It is monogamous marriage which is not entirely natural. It is a created institution but, nonetheless, one that works. Certainly, married men are happier than unmarried men; however, the degree to which spinsters outlive their married sisters suggests that marriage is more in the chaps' interest than that of females. Generally speaking, men are quite appalling at making homes; but women, like our queer flamingos, make homes perfectly naturally. And it is this very difference between the sexes which is the essence of marriage.

But Vincent Twomey, the professor of moral theology at St Patrick's seminary in Maynooth, was not even speaking of marriage when he said: "A Catholic citizen or politician cannot vote for so-called 'civil unions' between people of the same sex." Firstly, Prof, congratulations on having the nerve to stand up for Catholic teaching. Not many of your crowd dare raise a nose above the pulpit these days, other than to bleat about all opinions being valid. But that said, what does "cannot vote for so-called civil unions" mean? Are you saying it is sinful for a Catholic politician to vote for civil unions, rather as a generation ago the Catholic Church - in a rather more confident mood than that whipped, craven, apologetic creature slinking around the place today - declared that it was sinful to allow divorce? If it's not sinful, then what power lies in your term "cannot"?

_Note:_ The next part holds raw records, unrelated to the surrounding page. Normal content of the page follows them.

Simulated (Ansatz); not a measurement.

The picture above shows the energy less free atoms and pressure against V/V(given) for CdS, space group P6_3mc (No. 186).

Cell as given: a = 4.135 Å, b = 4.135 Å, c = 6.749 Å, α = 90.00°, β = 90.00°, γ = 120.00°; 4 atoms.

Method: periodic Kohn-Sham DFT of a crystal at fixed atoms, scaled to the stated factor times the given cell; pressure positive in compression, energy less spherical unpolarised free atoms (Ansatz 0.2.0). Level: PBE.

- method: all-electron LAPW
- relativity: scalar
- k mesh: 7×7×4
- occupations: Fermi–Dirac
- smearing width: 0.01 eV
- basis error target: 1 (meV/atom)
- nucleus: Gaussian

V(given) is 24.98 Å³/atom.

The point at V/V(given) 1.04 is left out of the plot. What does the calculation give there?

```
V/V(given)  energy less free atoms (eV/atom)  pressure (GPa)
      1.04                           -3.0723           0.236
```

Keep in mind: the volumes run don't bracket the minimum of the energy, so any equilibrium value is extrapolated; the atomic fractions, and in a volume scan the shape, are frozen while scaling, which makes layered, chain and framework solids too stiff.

Moreover, there is nothing "so-called" about civil unions; that is precisely what they are, and what the State should be allowing homosexual couples to enjoy. It is a civilised way of giving to loving partners the protection, rights and privileges which married couples have. But the term "marriage" cannot apply to such unions. We are not flamingos, after all. Marriages must have a groom and a bride, just as a coach must have a horse before it becomes a carriage. Merely because multicultural, I-feel-your-pain, I've-forgotten-who-I-am Canada uses the term "marriage" for its civil unions doesn't make them anything of the kind. It can call Saskatchewan the Himalayas with about as much effect.

For if same-sex couples can have marriages, can they have annulments on the grounds of non-consummation? Can they also have grounds for divorce, such as adultery? But what are consummation and adultery for lesbians, when they cannot have intercourse, and their sexual activity is, in essence, mutual masturbation? Are we to take sodomy as legal consummation for male homosexuals? And should homosexuals of either sex expect or sue for alimony if one divorces the other? Anomalies, anomalies: the inevitable consequence of pretending that wheat-fields are mountain ranges.

To be sure, the concept of civil union also leads to certain, if manageable, anomalies, as law often does - the most obvious being, classically, the two spinsters who live together in chaste companionship. It is surely unjust that they would not enjoy the protection of our inheritance laws for spouses, which they would have if civil unions were recognised in law, but only if together they jointly engaged in pelvic recreations. And it would be clearly wrong to make them falsely swear to having a sexual relationship simply in order to enjoy the inheritance and other rights of lesbian couples.

However, it is not difficult to envisage legal methodologies to create a certain legal consistency between couples who live together asexually and those who cohabit in a sexual relationship. Nonetheless, those in a permanent homosexual relationship cannot properly "marry", no matter what ceremonies they have gone through, any more than I can say I am a Hottentot, when a Hottentot is what I am not.

No, it's not fair, but then neither if life. Half of mankind can have babies, and the other half can reverse cars into narrow parking spaces in somewhat under a year. Half of mankind can have two-hour telephone conversations about food, and the other half has no one to telephone. What is merely the fleeting tense between past and future for the he-half of mankind is what the distaff part cannot visit a she-friend without bringing. That's it. Marriage is between the two complementary halves of mankind, the union of opposites. And just because Carlos and Fernando think they're married, it doesn't mean they are. But just don't tell them, all right? Flamingos have feelings too, you know.